Baltimore Jewish Paper Ordered To Liquidate Assets
A federal bankruptcy judge has ordered a trustee to run Alter Communications, the publishing firm of the Baltimore Jewish Times that was unable to reorganize under Chapter 11.
The 93-year-old newspaper, which says it has never missed an issue, could close by the end of the week, the Baltimore Sun reported.
Alter on Friday told U.S. Bankruptcy Court Judge Nancy Alquist that WJW Group LLC, the publisher of the Washington Jewish Week, would make a formal offer for Alter’s assets by Monday and close the deal by Wednesday, allowing the Jewish Times to publish on time, the Baltimore Sun reported.
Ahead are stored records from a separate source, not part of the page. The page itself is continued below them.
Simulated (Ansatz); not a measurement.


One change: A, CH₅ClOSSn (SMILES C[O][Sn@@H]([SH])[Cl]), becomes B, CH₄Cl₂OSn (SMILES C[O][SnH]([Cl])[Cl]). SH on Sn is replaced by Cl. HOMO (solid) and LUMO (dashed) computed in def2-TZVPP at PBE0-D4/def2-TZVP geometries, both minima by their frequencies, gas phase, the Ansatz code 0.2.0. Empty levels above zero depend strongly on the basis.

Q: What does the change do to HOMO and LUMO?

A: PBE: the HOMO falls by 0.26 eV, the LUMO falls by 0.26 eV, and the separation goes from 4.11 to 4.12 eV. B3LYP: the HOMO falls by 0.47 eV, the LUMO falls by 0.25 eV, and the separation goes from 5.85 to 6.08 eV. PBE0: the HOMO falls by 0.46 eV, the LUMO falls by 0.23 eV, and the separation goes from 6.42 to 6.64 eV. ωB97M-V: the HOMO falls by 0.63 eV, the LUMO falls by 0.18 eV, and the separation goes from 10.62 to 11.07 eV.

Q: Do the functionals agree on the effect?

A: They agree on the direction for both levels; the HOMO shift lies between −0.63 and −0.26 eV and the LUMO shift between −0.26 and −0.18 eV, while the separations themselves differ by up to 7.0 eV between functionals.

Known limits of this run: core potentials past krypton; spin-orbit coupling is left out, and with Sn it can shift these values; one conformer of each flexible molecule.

In an editorial Friday, the Baltimore Jewish Times wrote that it would go on.
“The Baltimore Jewish Times will be in subscribers’ mailboxes and on newsstands throughout the community on Friday, March 23, 2012, just as it has been every Friday for the past 93 years, despite a judge’s decision to appoint a trustee to handle the sale and distribution of the assets of its parent company, Alter Communications,” the editorial said.
“Alter has sufficient funds and receivables on the books to pay essential expenses and continue publishing while the trustee quickly arranges a sale to one of several potential buyers standing ready to acquire the company.”
Alter declared bankruptcy in April 2010 after the newspaper’s longtime printer, H.G. Roebuck & Son Inc., filed a $1.2 million lawsuit. Roebuck, concerned about Alter’s shaky financial position, had asked the judge to appoint the trustee. Alter has lost more than $430,000 in the past two months, the Sun reported.
Since 1996, Alter has sold off Jewish newspapers in Detroit, Atlanta, and Palm Beach and Boca Raton, Fla., as well as Vancouver, British Columbia. The Baltimore Jewish Times has a circulation of more than 50,000, as well as sister publications Style and Chesapeake Life.
“Although it is extremely difficult and sad for my family to give up the Jewish Times, we know that the JT, as well as the company and its employees, will be in good hands with any of the prospective buyers,” said publisher Andrew Buerger, whose family has owned the newspaper since its establishment. “It has taken the input, support and shared purpose of generations of Baltimore Jews to build this company and make the Jewish Times what it is, so its heritage ultimately does not belong to any one family; it belongs to the community.”